Question about convergence on repetitive data

Question

Question about convergence on repetitive data

mrocklin opened this issue 7 years ago · comments

This is a question for @moody-marlin and @mcg1969

I expect that many large datasets will be highly repetitive. That is that I expect a sample of the data to be decently representative of the full dataset. Given this structure, it feels inefficient for our iterative algorithms to go over the entire dataset before updating parameters.

Are there situations in which it is advantageous to cycle through different subsets of the full dataset?

As a naive (probably wrong) example perhaps we would partition the data into ten randomly selected subsets, and then perform a single round of gradient descent on each in turn to obtain a new gradient direction.

Chris White · Answer 1 · Wed Mar 01 2017 23:16:48 GMT+0800 (China Standard Time)

This is the insight that randomized algorithms like stochastic gradient descent take advantage of; so, in theory you could compute the gradient on a randomly selected chunk and use that to update the coefficients at each iteration. I'm not convinced this would work well with only 10 chunks, but we could also take random subsets of data from a given chunk to increase the randomness. I do think there is an appetite for randomized algorithms, and with the current code structure + how easy dask makes it to get a list of chunks, I think this would be fairly easy to write up a simple implementation.

Related, what are the costs of rechunking large datasets every 10-20 iterations?

Matthew Rocklin · Answer 2 · Wed Mar 01 2017 23:37:12 GMT+0800 (China Standard Time)

If you want to do a full shuffle then the answer is "somewhat expensive". If you want to split per-chunk then the answer is "pretty cheap"

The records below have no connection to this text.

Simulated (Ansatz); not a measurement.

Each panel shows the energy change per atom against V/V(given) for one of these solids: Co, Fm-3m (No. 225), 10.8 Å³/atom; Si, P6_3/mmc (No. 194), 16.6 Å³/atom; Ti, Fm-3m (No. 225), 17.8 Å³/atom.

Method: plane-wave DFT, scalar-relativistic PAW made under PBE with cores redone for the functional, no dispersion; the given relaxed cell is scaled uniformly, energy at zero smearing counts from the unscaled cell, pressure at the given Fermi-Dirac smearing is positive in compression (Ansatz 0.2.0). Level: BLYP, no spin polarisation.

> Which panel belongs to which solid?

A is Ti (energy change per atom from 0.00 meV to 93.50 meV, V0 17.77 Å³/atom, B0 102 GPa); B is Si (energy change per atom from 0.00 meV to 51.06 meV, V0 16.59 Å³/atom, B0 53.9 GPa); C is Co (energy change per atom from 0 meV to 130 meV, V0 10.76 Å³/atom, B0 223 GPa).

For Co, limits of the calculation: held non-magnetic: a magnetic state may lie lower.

We can trivially cycle through random chunks. This probably violates iid assumptions though in the common case. We can easily produce 10 1/10th size datasets by splitting each chunk into 10 and treating those splits as 10 dask.arrays. This has the cost of increasing the partition count by 10x, but that's usually ok (maybe not though if we're running into scheduling overheads (which we are)). Full shuffles are fairly expensive, I might be overly pessimistic here.

Hussain Sultan · Answer 3 · Tue Mar 14 2017 10:14:03 GMT+0800 (China Standard Time)

@moody-marlin for admm, does it matter if data is sorted or randomized?

Matthew Rocklin · Answer 4 · Tue Mar 14 2017 10:23:37 GMT+0800 (China Standard Time)

I suspect that randomization matters more if you consider only batches or samples at a time.

Chris White · Answer 5 · Tue Mar 14 2017 22:17:53 GMT+0800 (China Standard Time)

@hussainsultan yea, randomization is best -- sorted is probably not a good idea (example: imagine one of the local updates tries to fit a logistic regression on data that has no observed 1 event).

Hussain Sultan · Answer 6 · Wed Mar 15 2017 01:33:42 GMT+0800 (China Standard Time)

ADMM will still converge if the data is not randomized but take a long time, is that what you meant by not a good idea?